Ecobat Battery Technologies runs through the used battery recycling process it offers to customers across Europe.
There is a lot more to the Ecobat group than meets the eye. Besides being Europe’s largest specialist battery distributor, the group is also a leading collector and recycler of used batteries on three continents. In the EU, it fulfils battery collection services through operations in Germany, France, Italy, Norway, Poland, and the UK, collecting batteries from all over Europe.
The company’s processes ensure that more than 97% of material is recovered from the ‘End of Life’ battery during the recycling process.
The recycling process
Battery recycling typically generates three main elements: lead, plastic and sulphuric acid.
At Ecobat’s recycling base of operations, batteries are broken under controlled conditions to release acid, then crushed in a hammer mill and broken into smaller pieces for physical separation using water. Through the separation process, plastics float to the surface where they are removed for further separation before recycling. The lead components (plates, poles and paste) sink in the hydro- separation tanks and are removed for smelting. Before the paste can be smelted however, it is dewatered.
The battery paste and other lead- containing materials are fed into furnaces together with a reducing agent and smelted to produce lead metal. The grids and poles are also smelted in the same way. The lead recovered through the smelting process is then refined to produce various bespoke lead alloys, primarily for the battery industry.

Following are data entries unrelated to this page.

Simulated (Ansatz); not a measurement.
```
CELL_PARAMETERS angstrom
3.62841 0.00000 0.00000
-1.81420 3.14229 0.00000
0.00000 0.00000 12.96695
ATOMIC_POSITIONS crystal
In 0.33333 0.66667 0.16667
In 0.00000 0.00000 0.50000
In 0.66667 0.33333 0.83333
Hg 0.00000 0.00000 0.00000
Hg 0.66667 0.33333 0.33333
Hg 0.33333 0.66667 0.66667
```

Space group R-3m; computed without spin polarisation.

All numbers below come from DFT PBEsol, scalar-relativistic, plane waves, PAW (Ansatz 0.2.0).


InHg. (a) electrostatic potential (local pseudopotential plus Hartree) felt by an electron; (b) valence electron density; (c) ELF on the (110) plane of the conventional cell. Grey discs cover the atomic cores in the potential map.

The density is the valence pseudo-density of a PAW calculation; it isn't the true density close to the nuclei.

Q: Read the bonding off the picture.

In Europe, up to 75% of the lead material consumed is derived from secondary recycling rather than primary production.
The recovered sulphuric acid can be processed to produce sodium or calcium sulphate, which can be used in a variety of applications. Sodium sulphate, for example, can be used in detergent, glass and textile manufacturing. Calcium sulphate has a wide range of industrial uses, from the construction industry to the food industry. Plastics recovered from the recycling operations are further sorted into various fractions and, of these, the most valuable is polypropylene from the battery case. This is processed, cleaned and broken into chip, then dried, compounded, melted and extruded to form plastic pellets. New battery cases and other automotive products are produced from these pellets, with several vehicle manufacturers among the list of Ecobat’s customers.
In the UK, Ecobat Battery Technologies, formally Manbat, draws on the group’s expertise to provide a fully compliant battery scrap collection service. All collections are then recycled through its own group smelting facilities. This is not only complementary to its core specialist battery supplier activity, but also positions it as a true ‘closed loop’ green supplier.